Disclaimer: This post circulates around my experience with Cloudflare's initial screening process. I'm not affiliated with Cloudflare but I am an active applicant.
How It Works
After applying to Cloudflare for an entry-level engineering role, I received an email with two public repo links. The first was labeled as "general" and "required", the second was an optional challenge for applicants interested in systems engineering.
The first task was about utilizing Cloudflare's platform and tools to make a serverless webapp that, according to specification, 1) fetches a blank static website, 2) rewrites the site's HTML, and 3) serves the modified site to the user.
The second, optional task was to make a cli tool that measures a website's speed in responding to requests without using any libraries to handle the HTTP request.
Why this is the best dang screening process I've seen
The initial reactions I got after explaining it to my friends were along the lines of "What the heck?" and "That's way too much for a screening!".

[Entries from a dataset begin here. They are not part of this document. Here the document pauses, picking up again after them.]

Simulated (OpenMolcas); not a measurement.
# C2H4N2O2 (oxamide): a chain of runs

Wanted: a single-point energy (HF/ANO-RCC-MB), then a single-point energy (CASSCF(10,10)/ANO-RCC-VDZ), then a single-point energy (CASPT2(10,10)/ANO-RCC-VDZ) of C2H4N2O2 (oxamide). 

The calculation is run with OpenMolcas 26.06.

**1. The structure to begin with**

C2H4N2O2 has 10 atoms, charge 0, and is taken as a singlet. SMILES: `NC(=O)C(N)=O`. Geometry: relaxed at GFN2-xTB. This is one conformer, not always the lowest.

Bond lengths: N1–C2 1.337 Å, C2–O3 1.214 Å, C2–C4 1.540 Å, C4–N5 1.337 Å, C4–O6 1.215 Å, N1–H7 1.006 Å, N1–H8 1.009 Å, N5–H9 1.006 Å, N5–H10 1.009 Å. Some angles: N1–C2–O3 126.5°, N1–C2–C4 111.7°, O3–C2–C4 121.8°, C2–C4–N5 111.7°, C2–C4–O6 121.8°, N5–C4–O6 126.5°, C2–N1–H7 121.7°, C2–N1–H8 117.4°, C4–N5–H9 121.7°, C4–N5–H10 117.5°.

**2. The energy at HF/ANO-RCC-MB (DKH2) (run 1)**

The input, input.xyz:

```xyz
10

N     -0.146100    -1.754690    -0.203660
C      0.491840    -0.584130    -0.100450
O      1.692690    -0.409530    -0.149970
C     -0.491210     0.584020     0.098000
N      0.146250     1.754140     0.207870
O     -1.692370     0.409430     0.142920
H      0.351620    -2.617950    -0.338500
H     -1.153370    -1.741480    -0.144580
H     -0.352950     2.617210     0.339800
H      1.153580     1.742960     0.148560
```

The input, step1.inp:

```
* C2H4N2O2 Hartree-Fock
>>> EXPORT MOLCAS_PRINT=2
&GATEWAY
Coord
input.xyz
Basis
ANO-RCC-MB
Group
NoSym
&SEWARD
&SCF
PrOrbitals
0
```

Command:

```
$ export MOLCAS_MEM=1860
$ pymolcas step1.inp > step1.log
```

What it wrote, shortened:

But what are our alternatives? Leetcode and hackerrank challenges? Whiteboarding? Portfolio projects? Keywords on a resume? Video-game style aptitude tests? All of these metrics have their caveats. Most of them don't have any direct translation to work that will actually be done at a particular company and if the person is a good fit for your projects.
Cloudflare's approach does multiple things I haven't seen anywhere else.
- It tests a person's ability to understand and use their product
- It tests a person's ability to read and utilize their documentation to replicate an actual use-case of their customers.
- It educates applicants on their products, bringing in more users to their platform, regardless of the applicants' results.
- Because the general test is primarily about using their tools (with some JavaScript sprinkled in), it's fairly language agnostic.
- IT LEAVES APPLICANTS WITH A PORTFOLIO PROJECT!🤯 (two if you do both assignments)
KACHOW!💥 https://general-assignment.mperez.workers.dev/💥
When was the last time you left a screening challenge with something you can show off? I can't even show off my college assignments.
But how does this measure their ability to invert a binary tree???
It doesn't! And how often have you actually had to do that for an application? Do you use recursion for the sake of using recursion or because it's actually the most feasible solution for you?
But it's a good point, how can you measure a person's fundamentals? That's where the second assignment comes in.
The second assignment
It involves creating a command line tool that lets you measure your site's performance (response times to HTTP requests). Here are some things you could gleam about a person's fundamentals with this kind of assessment:
- Input streams (stdin, stdout, stderr)
- web sockets
- multithreading (if you want to make it fast)
- data structures (storing and retrieving results)
- algorithms (storing and retrieving results)
- tooling (package managers and makefiles)
- code hygiene
Conclusion
Granted, making these types of great screening assignments isn't easy. They take time, thought, and effort. Kind of like writing good unit and integration tests.
Is this scalable? Probably not as much as other methods, but even marketing has this type of approach. You can increase the size of your net, or you can raise the quality of those that make it even midway into your hiring funnel. You can even get useful feedback to improve your product or documentation (another possible assignment).
All in all, this was the best screening challenge I've ever taken part in. I hope more companies do the same. While it may seem like a pain to develop these types of assessments, treat it like unit and integration tests for people looking to join your main branch.
No matter the final result, applicants can walk away having learned something and with a shiny new project or two to help them with their job-hunt.
If you know of any companies that screen this way, please mention them in the comments! Thanks!
Note: Only the work of those that were issued the challenge will be considered. The assignments also appear to be seasonal so you will most likely receive a different challenge (another great feature for companies that take the time to do this, they're recyclable!).
Note2: The flaws of portfolio projects, in my opinion, is that unless two candidates did the same project you can't compare them. The assessors could value different things, making this a moving target. Finally, good projects are hard to come up with and take a lot of time; time you could be using to job hunt. This approach lets you do both at once.